STUN and NAT
Session Traversal Utilities for NAT (STUN) is a protocol used to assist applications in establishing peer-to-peer communications across Network Address Translations (NATs) or firewalls.
Network Address Translation (NAT) is commonly used in private networks to allow multiple devices to share a single public IP address. The vast majority of home and corporate internet connections use at least one level of NAT.
Overview
In order for one application to connect to another across a network, the
connecting application needs to know the IP address and port under which the
target application is reachable. If both applications reside on the same
network, then they can most likely connect directly to each other. In the
context of a Coder workspace agent and client, this is generally not the case,
as both agent and client will most likely be running in different private
networks (e.g. 192.168.1.0/24
). In this case, at least one of the two will
need to know an IP address and port under which they can reach their
counterpart.
This problem is often referred to as NAT traversal, and Coder uses a standard protocol named STUN to address this.

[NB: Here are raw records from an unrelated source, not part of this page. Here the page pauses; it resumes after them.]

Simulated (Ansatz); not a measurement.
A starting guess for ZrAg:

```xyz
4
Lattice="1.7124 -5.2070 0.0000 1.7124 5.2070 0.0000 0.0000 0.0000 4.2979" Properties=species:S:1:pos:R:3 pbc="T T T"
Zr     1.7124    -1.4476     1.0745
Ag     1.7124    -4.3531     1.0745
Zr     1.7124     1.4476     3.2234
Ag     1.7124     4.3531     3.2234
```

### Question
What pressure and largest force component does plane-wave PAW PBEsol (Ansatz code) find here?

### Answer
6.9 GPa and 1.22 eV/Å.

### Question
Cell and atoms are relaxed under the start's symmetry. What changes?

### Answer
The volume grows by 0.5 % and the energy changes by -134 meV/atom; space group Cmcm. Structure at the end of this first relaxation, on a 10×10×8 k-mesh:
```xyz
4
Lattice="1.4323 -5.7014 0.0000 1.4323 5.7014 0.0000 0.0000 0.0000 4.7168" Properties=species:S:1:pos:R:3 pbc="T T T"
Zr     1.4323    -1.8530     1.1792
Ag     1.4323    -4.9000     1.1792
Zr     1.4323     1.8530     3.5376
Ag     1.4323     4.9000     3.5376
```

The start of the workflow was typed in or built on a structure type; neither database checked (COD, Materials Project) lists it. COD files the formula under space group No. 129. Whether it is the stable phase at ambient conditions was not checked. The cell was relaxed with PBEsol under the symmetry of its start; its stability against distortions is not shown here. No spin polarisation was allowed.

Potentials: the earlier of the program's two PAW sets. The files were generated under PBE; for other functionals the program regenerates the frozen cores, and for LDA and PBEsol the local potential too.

Inside of that network, packets from the agent or client will show up as having
source address 192.168.1.X:12345
. However, outside of this private network,
the source address will show up differently (for example, 12.3.4.56:54321
). In
order for the Coder client and agent to establish a direct connection with each
other, one of them needs to know the ip:port
pair under which their
counterpart can be reached. Once communication succeeds in one direction, we can
inspect the source address of the received packet to determine the return
address.
The below glosses over a lot of the complexity of traversing NATs. For a more in-depth technical explanation, see How NAT traversal works (tailscale.com).
At a high level, STUN works like this:
- Discovery: Both the client and agent will send UDP traffic to one or more configured STUN servers. These STUN servers are generally located on the public internet, and respond with the public IP address and port from which the request came.
- Coordination: The client and agent then exchange this information through the Coder server. They will then construct packets that should be able to successfully traverse their counterpart's NATs successfully.
- NAT Traversal: The client and agent then send these crafted packets to their counterpart's public addresses. If all goes well, the NATs on the other end should route these packets to the correct internal address.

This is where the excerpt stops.